Selma applies to the inclusion of rights of all peoples. I want to examine the situation of Muslims on the metaphorical Selma of America, of the perhaps inevitable but certainly not finished march towards inclusion in the American public space.
Selma, America, Ferguson, the borders, the marginalized, the excluded. These are political problems, civic problems, economic problems, no doubt. As a person of faith, they also represent an unambiguous moral and spiritual crisis as well. It affects all of us. None of us can be free until all of us are free.
God is to be found among humanity. In particular, God is to be found among the suffering and the brokenhearted. Yes, God is everywhere and nowhere, present in all and beyond all — and yet there is a “favoritism” that God has towards the long-suffering, those who are marginalized and oppressed for no fault of their own.

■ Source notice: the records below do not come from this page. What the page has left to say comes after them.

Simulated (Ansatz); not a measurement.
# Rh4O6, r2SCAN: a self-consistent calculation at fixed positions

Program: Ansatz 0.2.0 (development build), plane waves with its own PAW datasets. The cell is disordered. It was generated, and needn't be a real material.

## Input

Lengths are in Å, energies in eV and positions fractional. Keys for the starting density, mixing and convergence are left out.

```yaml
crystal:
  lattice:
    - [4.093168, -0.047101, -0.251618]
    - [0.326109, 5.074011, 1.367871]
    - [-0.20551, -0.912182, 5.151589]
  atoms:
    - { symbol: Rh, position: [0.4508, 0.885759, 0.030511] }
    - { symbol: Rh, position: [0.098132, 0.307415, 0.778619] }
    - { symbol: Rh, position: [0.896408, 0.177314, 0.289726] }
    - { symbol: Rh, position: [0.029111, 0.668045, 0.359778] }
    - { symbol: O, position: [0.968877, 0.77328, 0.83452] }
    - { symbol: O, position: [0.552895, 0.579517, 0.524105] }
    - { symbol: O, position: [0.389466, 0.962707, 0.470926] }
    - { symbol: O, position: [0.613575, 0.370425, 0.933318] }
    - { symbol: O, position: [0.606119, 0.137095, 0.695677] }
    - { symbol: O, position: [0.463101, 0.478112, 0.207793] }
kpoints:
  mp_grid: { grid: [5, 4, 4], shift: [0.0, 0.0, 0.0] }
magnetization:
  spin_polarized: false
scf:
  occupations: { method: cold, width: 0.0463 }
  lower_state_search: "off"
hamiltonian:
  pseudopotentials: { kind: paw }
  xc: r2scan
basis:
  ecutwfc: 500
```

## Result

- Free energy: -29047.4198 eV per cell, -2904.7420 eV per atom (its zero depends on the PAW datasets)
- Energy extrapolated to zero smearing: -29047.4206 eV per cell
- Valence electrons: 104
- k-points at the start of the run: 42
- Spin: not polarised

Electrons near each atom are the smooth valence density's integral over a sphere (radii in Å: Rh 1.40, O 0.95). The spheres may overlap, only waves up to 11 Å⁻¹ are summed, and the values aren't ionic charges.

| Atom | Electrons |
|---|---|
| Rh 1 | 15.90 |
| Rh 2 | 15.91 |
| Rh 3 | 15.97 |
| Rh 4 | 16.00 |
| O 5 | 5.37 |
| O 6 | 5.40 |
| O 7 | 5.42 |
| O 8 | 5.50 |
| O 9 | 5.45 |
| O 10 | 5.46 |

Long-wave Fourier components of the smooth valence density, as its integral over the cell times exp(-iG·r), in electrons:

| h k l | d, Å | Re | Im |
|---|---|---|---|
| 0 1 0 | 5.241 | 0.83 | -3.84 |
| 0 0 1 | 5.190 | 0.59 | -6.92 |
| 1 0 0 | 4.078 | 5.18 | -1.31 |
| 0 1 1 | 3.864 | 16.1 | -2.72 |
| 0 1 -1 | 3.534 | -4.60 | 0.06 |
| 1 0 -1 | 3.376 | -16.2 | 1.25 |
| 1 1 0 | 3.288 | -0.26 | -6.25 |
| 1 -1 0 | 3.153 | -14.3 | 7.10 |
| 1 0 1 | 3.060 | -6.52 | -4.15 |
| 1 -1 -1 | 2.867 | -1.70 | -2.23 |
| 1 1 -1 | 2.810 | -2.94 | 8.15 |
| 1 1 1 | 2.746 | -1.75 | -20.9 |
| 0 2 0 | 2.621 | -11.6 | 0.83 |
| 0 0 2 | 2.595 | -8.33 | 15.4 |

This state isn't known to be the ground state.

It’s for that reason that we track those people on the margins. There are many margins in today’s America: the poor, the undocumented, the sexually marginalized, Muslims, African-Americans…
It hurts me more when I see that message of exclusion coming from religious leaders. It perhaps shouldn’t matter where it is coming from, but it somehow does. Religion is neither positive nor negative, but simply an amplifier of all that is in our hearts. The beautiful becomes more beautiful; the vile becomes viler when it carries the authoritative force of religion.
I want religion to be a force of unity, a force for good, a force for justice. I want us to heed the call of God through Muhammad telling us that God is with the brokenhearted; I want to hear the voice of God in the Bible saying that the Divine is with the stranger, the widow, the marginalized, the weak, the poor, the orphan, the needy.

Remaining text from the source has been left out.